For my Thanksgiving week column, I decided to go back and write about Memoria.
I don’t feel like I’ve done the game justice here. I really liked it and I really would like others to share in my joy. Daedalic Entertainment’s output and I have not really gotten along. For all the praise they seem to get all I see are mediocre to downright awful point and click adventure games. Given the size of their output I can only assume they have multiple teams and that Memoria was made by a different team than Deponia, A New Beginning and The Night of the Rabbit.
Memoria still has its quirks, but for once it seems like they’ve marshaled their storytelling chops instead of their ‘look I’m smarter than you’ puzzle making skills. This is the first game of theirs I’ve played that I can say I not only enjoyed, but enthusiastically like. It’s a wonderful fantasy world and story about stories.

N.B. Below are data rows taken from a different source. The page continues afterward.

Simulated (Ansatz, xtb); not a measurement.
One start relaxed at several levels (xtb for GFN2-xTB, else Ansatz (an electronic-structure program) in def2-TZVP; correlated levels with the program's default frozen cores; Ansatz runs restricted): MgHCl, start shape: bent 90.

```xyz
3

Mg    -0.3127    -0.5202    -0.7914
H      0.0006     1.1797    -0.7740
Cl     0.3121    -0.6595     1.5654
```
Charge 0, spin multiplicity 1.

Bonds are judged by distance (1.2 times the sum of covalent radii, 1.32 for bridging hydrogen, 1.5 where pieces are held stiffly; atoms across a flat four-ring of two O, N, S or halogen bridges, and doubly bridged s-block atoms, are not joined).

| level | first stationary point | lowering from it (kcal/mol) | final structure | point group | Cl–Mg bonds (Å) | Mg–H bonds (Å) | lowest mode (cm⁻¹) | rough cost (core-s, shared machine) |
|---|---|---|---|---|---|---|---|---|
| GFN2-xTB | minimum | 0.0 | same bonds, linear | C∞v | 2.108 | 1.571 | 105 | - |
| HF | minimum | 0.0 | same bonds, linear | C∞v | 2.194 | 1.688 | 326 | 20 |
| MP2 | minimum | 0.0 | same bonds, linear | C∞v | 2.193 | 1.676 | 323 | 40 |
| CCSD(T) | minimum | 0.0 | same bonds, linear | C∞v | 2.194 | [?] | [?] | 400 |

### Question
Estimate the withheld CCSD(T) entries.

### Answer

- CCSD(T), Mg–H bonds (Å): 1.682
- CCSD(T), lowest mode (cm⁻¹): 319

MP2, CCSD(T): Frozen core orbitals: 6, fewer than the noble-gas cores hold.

I was looking up details on the game when I came across the fact that ‘memoria’ is a real word. In finding what it meant I was impressed with how much it had to do with the core of the story and the game. We live and experience stories and speeches differently in the modern era than to how they were once told. The audience used to be an active participant in the process and wouldn’t just let the speaker get away with something they didn’t like. Nowadays you get tased for doing that. The more I thought on it the more I realize how much of the game is listening and then challenging the stories we hear.
Memoria is a game about stories and storytelling, but not just about their power or magic. It is about their culture of existence. Just wished I felt a better job explaining myself.